Urban and Metropolitan Governance (U&MG) 

The Urban and Metropolitan Governance (U&MG) Program will conduct research on emerging governance issues, convene stakeholders in the region to discuss this research, and then work to implement the most promising solutions. Although more specialized topics may later be advanced in other ways, the program will initially lay out a series of framing reports covering governance issues associated with both Harris County and the City of Houston.

There will be some overlap with the Urban Development, Transportation, and Placemaking Program described above. For example, the Rice Village pilot project includes the examination of special district options and other regulatory mechanisms that may help communities assemble the needed political and economic resources to implement solutions. 

U&MG Projects, 2015-2016

"The Houston Pension Question" 

Houston today faces an increasing unfunded liability for its employee pensions that totals at least $3.9 billion, as of 2015, up from $212 million in 1992. If no action is taken, that unfunded liability is expected to continue growing. However, the city has some options, however painful, that can reduce the unfunded liability and restrain its future growth. This report is designed to contribute to the ongoing discussion of the future of Houston's pensions by: 

-Clarifying the specific nature of the challenges affecting each of Houston's three pension systems.
-Putting Houston's pensions in greater budgetary context.
-Comparing and contrasting the position of Houston's pensions to those of other large U.S. cities.
-Identifying potential options for reform and explaining the advantages and disadvantages of each of those approaches.
-Highlighting the experience of several large U.S. cities that have pursued strategies to address their pension systems' liabilities.

Ship Channel Framing Reports

(In Progress)

The Houston Ship Channel, despite its economic importance to the City of Houston and larger metropolitan region, is, to many Houstonians, invisible. The channel is geographically removed from much of the city and greater region. Those Houstonians who do not live adjacent to the channel or whose work is not linked to the industries operating there are often unaware of the benefits and risks associated with work and life along the ship channel.

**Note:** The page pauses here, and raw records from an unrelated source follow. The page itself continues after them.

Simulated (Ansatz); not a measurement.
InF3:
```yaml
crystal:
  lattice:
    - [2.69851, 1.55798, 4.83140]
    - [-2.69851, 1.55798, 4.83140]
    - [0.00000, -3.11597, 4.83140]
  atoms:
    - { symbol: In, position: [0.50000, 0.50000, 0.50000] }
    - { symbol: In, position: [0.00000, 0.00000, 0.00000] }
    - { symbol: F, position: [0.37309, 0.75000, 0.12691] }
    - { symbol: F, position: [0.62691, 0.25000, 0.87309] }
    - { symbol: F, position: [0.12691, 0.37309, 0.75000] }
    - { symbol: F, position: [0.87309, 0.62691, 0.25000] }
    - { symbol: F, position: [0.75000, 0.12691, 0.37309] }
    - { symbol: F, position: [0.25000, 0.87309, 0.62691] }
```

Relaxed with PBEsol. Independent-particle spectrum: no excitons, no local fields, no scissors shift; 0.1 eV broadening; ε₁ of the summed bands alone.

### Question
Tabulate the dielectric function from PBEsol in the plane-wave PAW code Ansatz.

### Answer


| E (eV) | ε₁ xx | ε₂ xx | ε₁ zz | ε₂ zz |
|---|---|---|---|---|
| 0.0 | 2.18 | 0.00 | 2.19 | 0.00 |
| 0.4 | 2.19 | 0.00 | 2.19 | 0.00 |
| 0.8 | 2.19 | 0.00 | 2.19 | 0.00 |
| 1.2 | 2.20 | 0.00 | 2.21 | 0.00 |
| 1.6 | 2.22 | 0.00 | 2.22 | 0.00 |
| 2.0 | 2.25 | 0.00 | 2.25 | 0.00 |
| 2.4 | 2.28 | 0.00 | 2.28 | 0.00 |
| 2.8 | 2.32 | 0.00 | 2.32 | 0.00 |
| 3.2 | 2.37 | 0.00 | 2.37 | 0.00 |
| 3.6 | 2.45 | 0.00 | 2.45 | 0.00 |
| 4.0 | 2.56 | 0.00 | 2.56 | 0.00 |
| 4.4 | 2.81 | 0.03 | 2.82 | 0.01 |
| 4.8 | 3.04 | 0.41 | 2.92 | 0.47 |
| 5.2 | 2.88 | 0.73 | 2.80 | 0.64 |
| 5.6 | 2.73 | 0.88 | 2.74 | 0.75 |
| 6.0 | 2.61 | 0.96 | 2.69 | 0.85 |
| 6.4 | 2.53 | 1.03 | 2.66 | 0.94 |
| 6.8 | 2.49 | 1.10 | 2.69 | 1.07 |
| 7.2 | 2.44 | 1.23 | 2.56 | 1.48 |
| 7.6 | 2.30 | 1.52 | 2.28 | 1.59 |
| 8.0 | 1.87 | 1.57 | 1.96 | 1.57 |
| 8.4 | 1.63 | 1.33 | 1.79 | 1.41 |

When public attention is drawn to the channel, it often occurs at moments of crises. Oil spills, chemical accidents, and ship collisions, bring the presence of the ship channel to the fore. During these brief glimpses into the operation of the channel, the Port of Houston Authority is often placed at center stage, when in reality the governance of the channel is a complicated matrix of local, regional, state, and federal actors.

Two white papers, with accompanying maps, will help frame the importance of the Houston Ship Channel to the city and demonstrate the complicated nature of its governance.

  • Ship Channel Governance:

This white paper will frame the complicated network of government and non-government entities who have a role in the governance or operations of the Houston Ship Channel.

  • Private vs. Public Ports:

The Houston Ship Channel and the Port of Houston Authority have a unique relationship. The Authority controls a much smaller portion of the active port area than other major Port Authorities in the United States, yet it is often highlighted as the most important actor in the channel's governance.

 

Regional Governance Projects

(In Development)

The Kinder Institute is currently engaged with a wide variety of city, county, and regional actors to discuss what types of work needs to be done to study potential solutions to a number of issues.

This work could include everything from a look at governance and service provision in unincorporated Harris County to cooperation between regional government entities.